Factory Basics: Constructing TwoPoint Objects

Version ?env:FIRECROWN_VERSION

Authors

Marc Paterno

Sandro Vitenti

Purpose of this Document

This tutorial explains how to use the TwoPointFactory to construct TwoPoint objects from metadata and optional data. This is the core mechanism for building likelihood objects, regardless of whether your metadata came from generators or SACC files.

For conceptual background, see Two-Point Framework.

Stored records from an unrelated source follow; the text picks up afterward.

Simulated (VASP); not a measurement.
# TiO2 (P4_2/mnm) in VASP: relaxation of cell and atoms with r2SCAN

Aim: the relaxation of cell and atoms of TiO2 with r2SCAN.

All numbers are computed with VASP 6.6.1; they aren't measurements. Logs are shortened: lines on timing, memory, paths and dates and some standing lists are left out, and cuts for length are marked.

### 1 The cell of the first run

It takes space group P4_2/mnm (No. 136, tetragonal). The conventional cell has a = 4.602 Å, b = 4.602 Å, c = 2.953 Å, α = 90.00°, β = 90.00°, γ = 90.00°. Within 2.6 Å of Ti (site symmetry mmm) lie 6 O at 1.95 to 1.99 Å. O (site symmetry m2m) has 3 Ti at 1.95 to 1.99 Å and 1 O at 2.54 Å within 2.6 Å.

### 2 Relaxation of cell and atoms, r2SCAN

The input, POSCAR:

The Role of TwoPointFactory

The TwoPointFactory automates the construction of TwoPoint likelihood objects. It:

Inspects metadata to determine what types of measurements are involved
Delegates to source factories (e.g., WeakLensingFactory, NumberCountsFactory) based on measurement types
Applies modeling choices including systematics and nuisance parameters
Produces ready-to-use TwoPoint objects that can compute theory predictions or evaluate likelihoods

Input: Metadata ± Data

The factory accepts either:

Layout only (TwoPointHarmonic or TwoPointReal) → produces theory-only TwoPoint objects
Measurement (TwoPointMeasurement) → produces TwoPoint objects with both data and theory

The metadata can come from two sources:

Generated (Two-Point Generators): Programmatically created using Firecrown’s generators
Extracted (Loading SACC Data): Read from existing SACC files

Regardless of source, the factory treats the metadata identically.

Output: TwoPoint Objects

Each produced TwoPoint object: - Contains all modeling assumptions (systematics, bias models, etc.) - Can compute theoretical predictions via compute_theory_vector() - If created from measurement data, can contribute to likelihood evaluation - Is a subclass of Statistic and can be combined into a Likelihood

Source Factory Mapping

The TwoPointFactory automatically maps measurement types to appropriate source factories:

Galaxies.COUNTS → NumberCountsFactory
Galaxies.SHEAR_E, Galaxies.SHEAR_T, etc. → WeakLensingFactory

Multiple TypeSource Support

The factory can hold multiple instances of the same source factory type, each associated with a different TypeSource. This enables distinct modeling choices for subpopulations:

# Example: Different systematics for red vs. blue galaxies
factory = TwoPointFactory(
    correlation_space=TwoPointCorrelationSpace.HARMONIC,
    number_counts_factories=[
        NumberCountsFactory(type_source="red", ...),
        NumberCountsFactory(type_source="blue", ...),
    ]
)

By default, both bins and factories use TypeSource.DEFAULT, so simple analyses don’t need to worry about this feature.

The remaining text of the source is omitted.